Jihan Yang, a rising researcher in machine learning and computer vision, is currently a postdoctoral associate at New York University’s Courant Institute of Mathematical Sciences, where he works under Professor Saining Xie on next-generation multimodal AI systems. His research sits at the frontier of Multimodal Large Language Models (MLLMs), with a focus on spatial intelligence, long-video understanding, and agent-based reasoning. Yang has quickly gained recognition within the field through a series of high-impact publications at leading conferences including CVPR, NeurIPS, ICML, and ICLR, where his work explores how AI systems can better perceive, reason about, and interact with complex real-world environments.
Prior to joining NYU, Yang completed his PhD at the University of Hong Kong under the supervision of Professor Xiaojuan Qi, where he built a strong foundation in 3D vision, domain adaptation, and open-world scene understanding. His early work contributed to advancing 3D object detection and semantic segmentation, including influential papers on self-training methods and sim-to-real transfer. Over time, his research evolved toward more ambitious goals—developing unified models that bridge perception and reasoning. This trajectory is reflected in projects such as “Thinking in Space” and “Cambrian,” which investigate how multimodal models can construct and manipulate spatial representations across time, laying the groundwork for more general-purpose AI systems.
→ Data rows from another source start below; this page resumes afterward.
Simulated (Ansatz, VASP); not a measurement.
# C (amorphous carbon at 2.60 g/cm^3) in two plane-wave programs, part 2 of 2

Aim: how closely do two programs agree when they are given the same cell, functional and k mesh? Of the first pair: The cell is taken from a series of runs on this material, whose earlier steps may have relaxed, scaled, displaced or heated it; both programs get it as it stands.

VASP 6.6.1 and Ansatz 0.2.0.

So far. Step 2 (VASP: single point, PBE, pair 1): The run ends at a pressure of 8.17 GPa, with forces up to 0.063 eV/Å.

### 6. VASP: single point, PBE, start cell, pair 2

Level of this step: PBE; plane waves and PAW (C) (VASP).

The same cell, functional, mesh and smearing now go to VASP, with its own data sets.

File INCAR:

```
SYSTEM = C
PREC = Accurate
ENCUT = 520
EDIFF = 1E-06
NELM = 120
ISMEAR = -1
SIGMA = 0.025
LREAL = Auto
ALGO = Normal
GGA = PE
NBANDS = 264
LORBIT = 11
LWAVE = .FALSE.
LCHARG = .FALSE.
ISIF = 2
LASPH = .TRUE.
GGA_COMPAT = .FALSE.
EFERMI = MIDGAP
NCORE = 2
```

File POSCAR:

Yang’s academic journey began at Sun Yat-sen University, where he earned his undergraduate degree in software engineering, graduating with top honors. Alongside his academic work, he gained industry research experience through internships at leading AI labs including Tencent, SenseTime, and YITU Technology, where he worked on applied computer vision problems. Known for combining theoretical depth with practical impact, Yang has also contributed to widely used open-source tools such as OpenPCDet. His work continues to push the boundaries of how AI systems integrate vision, language, and real-world grounding—positioning him as part of a new generation of researchers shaping the evolution of intelligent, multimodal systems.